Support Yourself By Blogging? Not Really

By Mark Feffer

For refugees from an intellectual and real-time-oriented business – like many aspects of tech, for example – the notion of blogging for profit has natural appeal. An ex-colleague of mine blogs for a living, and a few professional acquaintances in transition have at least toyed with the idea.

How achievable is it? Not very – unless you’re able to get by on $22,000 a year even after putting in enough work to attract what’s considered a large audience for a blogger (100,000 unique visitors every month). That’s what evidence from a widely cited survey indicates. And it’s reinforced by anecdotal evidence from individual bloggers.

The economic potential of blogging is suddenly a hot topic, due in large part to an article in Tuesday’s Wall Street Journal by guest columnist Mark Penn (better known as one of the nation’s leading election campaign strategists). Penn cobbled together statistics from disparate surveys to argue that some 450,000 Americans rely on blogging as their main income source – more numerous than computer programmers or firefighters, and almost as numerous as lawyers – and those with substantial readership earn $75,000 on average.

Figures Don’t Lie, But….

Other authorities – who apparently have greater respect for the numbers and sources they quote – call Penn’s conclusions suspect (to be polite).

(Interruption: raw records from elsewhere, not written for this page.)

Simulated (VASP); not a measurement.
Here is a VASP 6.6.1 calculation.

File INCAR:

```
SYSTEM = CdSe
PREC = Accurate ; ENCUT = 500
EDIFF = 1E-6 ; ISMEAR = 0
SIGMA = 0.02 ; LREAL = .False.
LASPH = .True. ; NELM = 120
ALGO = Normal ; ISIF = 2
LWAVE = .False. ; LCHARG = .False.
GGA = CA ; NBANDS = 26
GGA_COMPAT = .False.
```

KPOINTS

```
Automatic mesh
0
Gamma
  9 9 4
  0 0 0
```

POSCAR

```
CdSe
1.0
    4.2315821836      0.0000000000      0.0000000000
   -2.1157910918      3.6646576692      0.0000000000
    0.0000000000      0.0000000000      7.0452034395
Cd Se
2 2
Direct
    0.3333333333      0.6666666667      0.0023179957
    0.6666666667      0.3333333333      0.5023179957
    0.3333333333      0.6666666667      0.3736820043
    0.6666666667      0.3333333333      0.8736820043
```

“This article is ABSURD!,” one well-known financial journalist and blogger e-mailed me in reply. “My blog gets more than 100k unique visitors and was earning $200/year before we removed the ads (no point in having them).” He goes on to cite a friend whose site also draws heavy traffic, is highly targeted to a well-defined group… and brings in about $6,000 a year in ad revenue.

“No one is living off this money!” my contact concludes. “The notion that half a million people make anything near subsistence on blogging is total crap. I’m used to bad statistics, but this is really beyond the pale.”

(For a rigorous dissection of Penn’s methods, see Waldo Jaquith’s post in the Virginia Quarterly Review.)